Docker-compose does not reflect changes in requirements.txt

I think the problem likely is that $ docker-compose up alone will not rebuild your images if you make changes. In order to get docker-compose to include your changes to your requirements.txt you will need to pass the --build flag to docker-compose.

I.e instead run:

docker-compose -f docker-compose-dev.yml up --build -d

Which will force a docker-compose rebuild the image. However this will rebuild all images in the docker-compose file which may or may not be desired.

If you only want to rebuild the image of a single service you can first run docker-compose -f docker-compose-dev.yml build web, then afterwards just run your original docker-compose command.

More info on the build command here.


Try to install requirements from the copied file

https://docs.docker.com/develop/develop-images/dockerfile_best-practices/

It is an example of their Dockerfile

COPY requirements.txt /tmp/
RUN pip install --requirement /tmp/requirements.txt

This is what you have

RUN pip install -r requirements.txt

Then after you have changed your docker file, you have to stop your container, remove your image, build a new one, and run container from it.
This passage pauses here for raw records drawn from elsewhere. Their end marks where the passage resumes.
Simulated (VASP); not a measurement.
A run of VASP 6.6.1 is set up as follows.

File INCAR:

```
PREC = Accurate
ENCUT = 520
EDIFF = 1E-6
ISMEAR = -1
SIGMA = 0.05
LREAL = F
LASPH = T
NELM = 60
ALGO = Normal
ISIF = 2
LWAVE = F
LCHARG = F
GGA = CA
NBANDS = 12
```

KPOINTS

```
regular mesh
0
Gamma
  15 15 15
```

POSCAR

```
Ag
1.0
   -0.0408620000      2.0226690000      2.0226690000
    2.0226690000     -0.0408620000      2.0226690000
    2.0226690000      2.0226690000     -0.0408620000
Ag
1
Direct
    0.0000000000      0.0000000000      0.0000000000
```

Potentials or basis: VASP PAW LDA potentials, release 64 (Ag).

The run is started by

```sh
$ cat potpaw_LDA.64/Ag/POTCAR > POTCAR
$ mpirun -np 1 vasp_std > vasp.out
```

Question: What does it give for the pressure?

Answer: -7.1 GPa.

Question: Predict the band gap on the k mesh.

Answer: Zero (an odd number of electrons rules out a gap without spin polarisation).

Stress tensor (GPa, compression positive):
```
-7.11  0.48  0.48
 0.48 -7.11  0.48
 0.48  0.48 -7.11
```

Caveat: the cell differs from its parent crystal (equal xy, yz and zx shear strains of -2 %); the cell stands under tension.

Stop container and remove the image.

docker-compose down
docker-compose --rmi all

--rmi all - removes all images. You might want to use --rmi IMAGE_NAME

And to start it (if you use not default parameters, change these commands with your arguments).

docker-compose up

Update

In case you have running docker and you do not want to stop it and rebuild an image (if you just want to install a package or run some commands or even start a new application), you can connect the container from your local machine and run command line commands.

docker exec -it [CONTAINER_ID] bash

To get [CONTAINER_ID], run

docker ps

Note docker-compose ps will give you containers names, but you need container id to ssh the container.